Bricks and Kicks: LEGO’s World Cup Ad Hits Big for Fans
LEGO
Play Unstoppable
LEGO’s Women’s World Cup ad isn’t just an opportunity for the toy brand to get in on a major sporting event, it’s a chance for LEGO to get across its philosophy of play, the purpose that underpins the Danish company and shines through in most of its ads.
Play and imagination in the LEGO world is a way to grow, express yourself and overcome your fears, and the ad mixes top footballers from the women’s game with a typical LEGO ad fantasia, full of brick-based scoring and shooting challenges as well as the more usual penalty kicks and stunning goals. We see fans as well, cheering on Megan Rapinoe, one of the ad’s stars. The ad is topped off with a child’s voiceover about the power of play.
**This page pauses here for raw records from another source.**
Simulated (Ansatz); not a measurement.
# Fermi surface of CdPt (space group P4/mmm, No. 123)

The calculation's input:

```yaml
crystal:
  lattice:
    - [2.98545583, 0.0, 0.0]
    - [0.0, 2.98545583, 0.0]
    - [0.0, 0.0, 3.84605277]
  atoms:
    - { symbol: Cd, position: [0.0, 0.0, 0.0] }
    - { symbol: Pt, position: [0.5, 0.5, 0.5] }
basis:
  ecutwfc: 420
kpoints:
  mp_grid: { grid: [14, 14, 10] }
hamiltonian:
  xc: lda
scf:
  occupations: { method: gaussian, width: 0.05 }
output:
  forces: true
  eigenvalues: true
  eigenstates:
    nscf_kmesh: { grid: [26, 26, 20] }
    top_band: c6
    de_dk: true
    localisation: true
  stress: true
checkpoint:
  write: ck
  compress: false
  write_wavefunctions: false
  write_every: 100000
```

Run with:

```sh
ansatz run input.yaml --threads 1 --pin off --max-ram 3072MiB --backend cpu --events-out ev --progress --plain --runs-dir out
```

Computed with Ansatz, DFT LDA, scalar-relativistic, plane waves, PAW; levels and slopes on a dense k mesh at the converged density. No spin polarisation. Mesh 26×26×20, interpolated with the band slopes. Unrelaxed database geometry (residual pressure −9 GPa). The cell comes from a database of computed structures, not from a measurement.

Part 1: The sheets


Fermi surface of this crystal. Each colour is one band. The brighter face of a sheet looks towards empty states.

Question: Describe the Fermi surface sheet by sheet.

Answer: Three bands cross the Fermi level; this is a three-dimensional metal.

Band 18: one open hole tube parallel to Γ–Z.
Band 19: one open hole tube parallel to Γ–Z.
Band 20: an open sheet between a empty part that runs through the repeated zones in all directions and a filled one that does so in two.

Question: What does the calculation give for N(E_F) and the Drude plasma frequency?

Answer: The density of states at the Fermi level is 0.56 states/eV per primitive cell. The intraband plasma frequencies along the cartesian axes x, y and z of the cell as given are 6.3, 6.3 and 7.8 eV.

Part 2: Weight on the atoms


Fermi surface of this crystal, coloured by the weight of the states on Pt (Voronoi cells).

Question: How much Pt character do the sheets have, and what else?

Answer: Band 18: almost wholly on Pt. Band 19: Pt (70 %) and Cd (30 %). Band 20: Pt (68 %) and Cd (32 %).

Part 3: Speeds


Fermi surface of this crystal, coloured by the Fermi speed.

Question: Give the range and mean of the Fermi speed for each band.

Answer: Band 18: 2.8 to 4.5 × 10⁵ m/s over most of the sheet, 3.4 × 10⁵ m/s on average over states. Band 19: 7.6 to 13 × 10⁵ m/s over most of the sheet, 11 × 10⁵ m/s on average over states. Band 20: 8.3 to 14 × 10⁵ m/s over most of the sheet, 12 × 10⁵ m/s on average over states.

It’s a solid ad that gets into the spirit of a tournament which looks set to convert a whole new generation of girls worldwide to football. But the ad really comes into its own when football fans encounter it. We tested LEGO’s commercial among the general public and among a special sample of soccer fans, using Test Your Ad Pro, which allows custom testing alongside the standard representative sample.
Why football fans? Partly for the obvious reason that they’ll be the ones watching the games and seeing the ads – for a UK audience, the Lionesses and their rivals are multiple time zones away, so most of the audience will be those with an interest already. But we also wanted to see how well the ad did with sports fans because of a new report being published on July 31 from System1 and FUSE, titled The Sport Dividend.
The Sport Dividend is about exactly what it says – the bonus to effectiveness brands can get when they include elements which appeal to sports fans. The Sport Dividend is the uplift in effectiveness an ad gets among sports fans – and since 44% of the UK population play or watch a sport regularly and 70% of Americans identify as sports fans, that’s not a niche market. What we looked for in the report were ads which did well among the general population and then saw a jump in performance with that sports fan audience.
LEGO’s World Cup commercial is exactly this kind of ad. It scores 3.2-Stars among the general population in the UK – a good performance, but roughly in line with its overall category. In The US, the general population rates it 2.8-Stars. Among football fans, though, it hit an excellent 4.7-Stars in the UK and 5.2 in the US. Massively better. But what accounts for that improvement?
One of the most interesting aspects of the study is how creative elements in advertising work differently among a sports audience. As you’d expect, the football elements in the LEGO ad go down extremely well along the fan sample. But in the study we found that aspects of ads which often drag them down creatively – like voiceovers – can have a different effect for sports fan viewers.
Voiceovers generally underperform because they distract from the action on screen, and this split attention dampens emotional response. But sports fans are used to voiceovers from commentators – they have no problem processing action and description simultaneously, and in The Sport Dividend we saw that the negative effect of voiceovers disappeared for the custom sample. It looks like that’s happening for LEGO, too, with that big jump in effectiveness turning an average ad into a winner.